A not so little hidden gem can be found on the road into Halifax, West Yorkshire.  We were travelling through from Hebden Bridge and there before us rose Wainhouse Tower, a Victorian Folly. It wasn’t advertised, but you can’t really miss its great bulk.  A small unmarked footpath beside a graveyard led us to the entrance, where we found several families waiting their turn to climb the Tower.  On asking the Calderdale Council staff member when the tower was open, we were told, “on Bank Holidays and Father’s Day!” he replied in a friendly Yorkshire accent that made 'Father's Day' sound like 'Feather's Day'. As luck would have it just so happened we were passing on May Day Bank Holiday.

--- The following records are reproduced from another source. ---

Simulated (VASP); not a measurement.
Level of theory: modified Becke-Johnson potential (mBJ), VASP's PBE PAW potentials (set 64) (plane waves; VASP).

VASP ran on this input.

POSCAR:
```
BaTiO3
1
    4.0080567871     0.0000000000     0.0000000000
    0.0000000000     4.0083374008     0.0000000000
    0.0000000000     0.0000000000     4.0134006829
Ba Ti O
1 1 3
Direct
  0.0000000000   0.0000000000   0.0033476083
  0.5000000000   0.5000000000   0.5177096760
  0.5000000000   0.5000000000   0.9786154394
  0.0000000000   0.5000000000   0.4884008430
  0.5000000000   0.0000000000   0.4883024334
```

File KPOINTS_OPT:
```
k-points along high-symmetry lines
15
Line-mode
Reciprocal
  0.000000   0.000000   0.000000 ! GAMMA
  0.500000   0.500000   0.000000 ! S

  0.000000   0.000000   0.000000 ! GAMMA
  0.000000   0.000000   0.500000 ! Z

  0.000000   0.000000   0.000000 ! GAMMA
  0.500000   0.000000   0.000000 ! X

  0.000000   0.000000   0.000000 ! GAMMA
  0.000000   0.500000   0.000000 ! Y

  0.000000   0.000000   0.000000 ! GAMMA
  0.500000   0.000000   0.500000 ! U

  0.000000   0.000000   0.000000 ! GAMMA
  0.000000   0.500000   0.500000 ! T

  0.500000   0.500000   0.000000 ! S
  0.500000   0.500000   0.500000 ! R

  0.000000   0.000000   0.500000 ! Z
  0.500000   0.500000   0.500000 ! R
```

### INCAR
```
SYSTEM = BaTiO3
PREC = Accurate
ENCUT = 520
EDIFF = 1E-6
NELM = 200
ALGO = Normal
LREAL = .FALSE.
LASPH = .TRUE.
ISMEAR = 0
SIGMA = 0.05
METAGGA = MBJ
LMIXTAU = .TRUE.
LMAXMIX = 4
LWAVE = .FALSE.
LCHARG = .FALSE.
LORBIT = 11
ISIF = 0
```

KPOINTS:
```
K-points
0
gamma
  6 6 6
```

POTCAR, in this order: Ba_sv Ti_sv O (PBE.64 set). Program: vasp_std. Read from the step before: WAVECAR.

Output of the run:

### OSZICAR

It took determination and willpower for me to ascend the 369 steps to the top, along with my daughter Hannah and husband John, who had already yomped 6 miles around Hardcastle Crags earlier in the day! Although, when I saw children as young as 3 or 4 doing it, I thought I might be able to manage!  The blackened walls on either side of the stone steps did not help to illuminate the way; however every so often there was a small window letting in a shaft of light, which was very welcome, these little alcoves also served as passing areas, as the staircase is quite narrow.  The long haul to the top was definitely worth it, the view was spectacular, giving the successful climber a new perspective on the outlying area below.  Anyone with an aversion to heights would be advised not to look down over the balustrade though and I must admit to having slightly wobbly legs.  There are a further 34 steps to the upper balcony; however this area wasn’t open.

http://www.visitcalderdale.com/attra-wainhouse-tower details the following: 

Born in 1817 John Edward Wainhouse inherited his Uncle’s Dyeworks on Washer Lane, Halifax in 1856. The Dyeworks were typical of the day, causing considerable pollution because of smoke emissions.  Halifax was badly affected by smog. For weeks on end the smoke laden atmosphere blanketed the town, reducing sunlight and contaminating the landscape with soot and sulphur trioxide. This national problem caused the Government to introduce a Smoke Abatement Act. Wainhouse developed the idea of building a chimney 350 metres up the hillside from the Dyeworks, connected to it by an underground tunnel. Sir Henry Edwards, A wealthy neighbour of John Edward Wainhouse, made complaints about the smoke nuisance caused by the Dyeworks, leading to a feud between the two men.   Mr Isaac Booth (who was also Sir Henry’s architect) was asked by Wainhouse to design and build the mill chimney. The design incorporated an internal staircase that led to four balcony features. This exacerbated the deepening feud between Wainhouse and Sir Henry. Sir Henry, an extrovert and boastful man, claimed that his private estate at Pye Nest could not be viewed from any house o the hills. Wainhouse said he would rectify this by putting an observatory at the top of his chimney.  Work commenced in 1871. In 1873, as a result of the feuding; the architect Isaac Booth decided he could no longer work for either man. This led to the appointment of Richard Swarbrick Dugdale, who redesigned the upper section of the building. The new design incorporated a corbelled and balustrade balcony, surmounted by a lantern dome and finial. The building was completed on the 9th September 1875. It is estimated that over 9,000 tonnes of materials were used. The total cost is thought to be in the region of £15,000.   The structure was never actually used as a working chimney and as such, is regarded by many as one of Britain's finest follies. John Edward Wainhouse died on 26th July 1883 at the age of 66.

The Tower and three acres of surrounding land was sold by auction in 1887. The Tower changed hands several times until coming under the ownership of the Halifax Corporation in 1919. During the Second World War the Tower was used by the military authorities as an observation post.  As a result of the reorganisation of Local Government in 1974, Wainhouse Tower became the property of Calderdale Council. Today the Tower is used as a viewing platform.

It’s definitely work a visit if you’re free on a bank holiday Monday (or F(e)ather’s Day of course).